Paris is the perfect city for food lovers – especially if you’re not flat broke! We spent much of the weekend exploring Le Quartier Latin, thinking, talking about, sampling and eating all the wonderful French food on display. I could spend the rest of the week writing about the weekend but, instead, here are a few of the food highlights of our trip to Paris.

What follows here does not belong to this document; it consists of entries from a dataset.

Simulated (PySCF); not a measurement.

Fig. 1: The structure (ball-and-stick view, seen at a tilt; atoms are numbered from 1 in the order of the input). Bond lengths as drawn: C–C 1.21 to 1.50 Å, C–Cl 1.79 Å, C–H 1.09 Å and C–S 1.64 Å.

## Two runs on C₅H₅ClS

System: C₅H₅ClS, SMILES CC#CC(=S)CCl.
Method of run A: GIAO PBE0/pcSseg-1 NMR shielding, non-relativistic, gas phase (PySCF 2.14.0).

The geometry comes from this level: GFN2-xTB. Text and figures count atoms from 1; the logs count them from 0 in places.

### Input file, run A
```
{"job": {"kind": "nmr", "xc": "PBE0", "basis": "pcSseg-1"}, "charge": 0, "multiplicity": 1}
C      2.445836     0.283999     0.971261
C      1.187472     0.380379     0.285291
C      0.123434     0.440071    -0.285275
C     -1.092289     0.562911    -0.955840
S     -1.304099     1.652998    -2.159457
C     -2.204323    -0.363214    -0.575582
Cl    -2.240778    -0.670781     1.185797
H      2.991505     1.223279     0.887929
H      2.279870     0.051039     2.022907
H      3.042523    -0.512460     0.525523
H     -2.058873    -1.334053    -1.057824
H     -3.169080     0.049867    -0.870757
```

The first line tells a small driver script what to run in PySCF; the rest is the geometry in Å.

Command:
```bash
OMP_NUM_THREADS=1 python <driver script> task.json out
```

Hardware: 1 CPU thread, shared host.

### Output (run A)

Les goûtes de Paris à Samedi – Tastes of Paris: Saturday
– café crème, les tartines – pieces of fresh crunchy baguette, slathered with sweet butter – and strawberry jam for breakfast.
– tooth-shudderingly sweet Turkish delight, moist nutty baklava and a restorative cup of coffee in the annex to theInstitut du Monde Arabe after a fascinating walk around their L’Age d’Or des Sciences Arabes exhibition.
– the hustle and bustle of market street Rue Mouffetard, complete with the savoury scent of rotisserie meats at the charcuterie, pungent fromagerie and fragrant chocolatiers, all demanding my attention, tastebuds and euros.
– lunch was bought on the street and transported back to the hotel room for an impromptu picnic. Herb flavoured ham shank hot from the rotisserie with a roasted quail, all crisp greasy skin and fragile bones to be stripped of flesh. We also got a serving of baby new potatoes, cooked at the base of the rotisserie, soaked in all the fat and flavour, and a demi baguette to mop up the juices. That was accompanied with a bottle of syrah, followed that with a small chalky button of goat’s cheese and, some time later, with a few tiny melt-in-the-mouth macaroons.
– defrosting after an icy wind-blown trip up the Eiffel Tower in a bar with a couple of hot bitter coffees and a warming mellow calvados
– despite an extended search for a recommended restaurant called l’Afghanistan in the 11eme our dinner was mostly red wine. The restaurant was complet, full, so we grabbed a couple of eaten-on-foot pastries from an Algerian bakery and repaired to a bar called Le Chat Noir to deplete their stocks of Bordeaux.

Manger de Dimanche: Sunday eating
– a couple of pain au chocolate eaten while wandering the city looking for a Sunday morning organic market mentioned on Chocolate & Zucchini.
– restorative hot chocolate with warm flaky croissants at a café while we tried to figure out where our wandering had led us.
– after the purchase of an extra bag, a dizzying dash through emptying markets and closing shops for wine, cheese, garlic and chocolate to bring a little taste of Paris back to Dublin.
– ridiculous queues at la Musée d’Orsay made us decide to abandon sightseeing on Sunday and instead indulge in what became the pièce de résistance of the weekend – a three-course €19 menu complet at a quiet bar near the hotel. Good food, decent wine and leisurely eating.

Caroline

Caroline

Food writer. Broadcaster. Blogger. Author. Married to Eight Degrees Brewing. Member of the Irish Food Writers' Guild, founder of Irish Food Bloggers Association and co-author of Sláinte: The Complete Guide to Irish Craft Beer & Cider (New Island)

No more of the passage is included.